Ya La’ford: Sublimation: Ancestral Patterns Opening Reception April 22nd

Above: Les Trois Danseuses Chapter Two, Ya La’ford, 2014, 137.16 x187

The Yeelen Gallery is proud to announce the opening of Sublimation: Ancestral Patterns an exhibition featuring Jamaican-American installation artist Ya La’ford. The upcoming exhibit opens April 22nd, 2017 with an artist reception and remains on view thru May 2017.

Sublimation: Ancestral Patterns is the fifth and most significant Florida-based solo exhibition featuring several of her large-scale highly regarded stain-dyed paintings, cast from her self-made pigments, colorants, and paints. The geometric composed paintings serve as a gesture reflecting her Jamaican cultural hybridity through her journey to challenge notions of humanistic patterns and unseen experiences. Meticulous and methodical earth palettes inform the canvas, communicating vibrations to find ancestral whispers to progress the human story.

“La‘ford’s work pursues a keen understanding of the relationship and symbolic trajectories of the human experience and offers the viewer an instinctive pull towards the spiritually sublime,” says Yeelen Gallery owner Karla Ferguson.

Ancestral Patterns sublimated approach emphasizes a universal language that seeks an expansive, meditative posture that exudes the juxtaposition of finding light in dark. “As the work is viewed, the paintings infuse the environment with mystery intersecting with a loud silence to a universal whisper”, says La’ford. As viewers immerse themselves into the space, it aims to become an exchange of individual realities interwoven with the realism of the paintings as conceptual.

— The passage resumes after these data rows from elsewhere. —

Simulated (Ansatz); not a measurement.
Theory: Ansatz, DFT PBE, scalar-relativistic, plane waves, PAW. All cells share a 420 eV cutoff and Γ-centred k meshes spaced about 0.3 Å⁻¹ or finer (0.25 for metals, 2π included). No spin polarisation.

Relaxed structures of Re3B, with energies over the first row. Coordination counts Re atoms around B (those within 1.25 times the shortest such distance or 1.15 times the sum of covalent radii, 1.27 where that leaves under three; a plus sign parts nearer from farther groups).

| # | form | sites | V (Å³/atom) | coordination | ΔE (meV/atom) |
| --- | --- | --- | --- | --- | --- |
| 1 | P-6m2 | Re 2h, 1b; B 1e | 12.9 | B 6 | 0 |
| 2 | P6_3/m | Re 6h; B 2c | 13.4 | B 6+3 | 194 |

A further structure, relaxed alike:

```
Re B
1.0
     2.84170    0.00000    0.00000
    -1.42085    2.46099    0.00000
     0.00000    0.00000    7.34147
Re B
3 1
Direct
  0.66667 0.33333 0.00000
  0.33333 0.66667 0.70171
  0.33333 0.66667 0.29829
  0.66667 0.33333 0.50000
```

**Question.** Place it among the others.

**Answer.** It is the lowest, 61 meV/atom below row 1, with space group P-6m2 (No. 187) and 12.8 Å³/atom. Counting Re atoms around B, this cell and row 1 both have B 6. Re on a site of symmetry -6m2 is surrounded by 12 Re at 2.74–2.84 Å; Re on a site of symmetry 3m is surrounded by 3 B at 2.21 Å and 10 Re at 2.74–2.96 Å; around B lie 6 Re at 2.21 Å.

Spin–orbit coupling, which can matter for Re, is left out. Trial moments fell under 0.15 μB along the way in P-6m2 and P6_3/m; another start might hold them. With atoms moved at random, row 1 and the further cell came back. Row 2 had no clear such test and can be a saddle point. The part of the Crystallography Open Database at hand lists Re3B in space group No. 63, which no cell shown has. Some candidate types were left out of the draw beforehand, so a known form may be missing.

Vibrant planes of vermilion, cerulean and amber create a visual field that eclipses geometric flatness, inducing a luminous atmosphere that teeters on the edge of optical perception. The intermingled and cascading patterns emerge, geometry bends around itself, and shapes are shifted to find balance as drifting tonalities seem both motionless and radiating, emitting a sense of glowing transparency and the rich, ophthalmic warmth of captured light. These sensations foster a contemplative experience and encourage the viewer to expand outward and travel inward, moving simultaneously toward an understanding of the space and light in which the paintings inhabit while forging a quiet and powerful personal awareness.

About the Artist

Ya La’ford received her MFA from Art Institute of Boston in 2012, and her Juris Doctorate from University of Florida. Her work has been displayed at Clark Atlanta University, Rosenthal Gallery, Boston University, CHIHULY Gallery, Dr. Carter G. Woodson African American Museum, Dunedin Fine Art Gallery. La’ford is currently preparing her upcoming exhibitions at MFA, St. Petersburg, Ringling, and Tampa Museum, as well as in Thailand, Cuba, Egypt, and Colombia. Ya La’ford is a grant recipient of Joan Mitchell Foundation Scholarship, and her work can be found in numerous corporate and private collections across Europe, Asia, and the United States.
Among the most innovative contemporary artists and abstract painters, Ya La’ford’s paintings and installations explore themes of interconnectivity, meditation, and purity through landscapes of self-made earth tones. As fate would have it, Ya La’ford is also the granddaughter of renowned artist John Dunkley, one of Jamaica’s first and finest intuitive painters. His first solo show in America, Neither Day nor Night, will be on display at PAMM end of May 2017 http://www.pamm.org/exhibitions/john-dunkley-neither-day-nor-night.

Influenced by artists such as Mark Rothko, Norman Lewis, Sam Gilliam, Alma Thomas, Barnet Newman, Helen Frankenthaler and John Dunkley, La’ford remixes, combines, and unifies color, shape, and line to establish a spiritual relationship with the viewer, evoking feelings of enlightenment and self-awareness.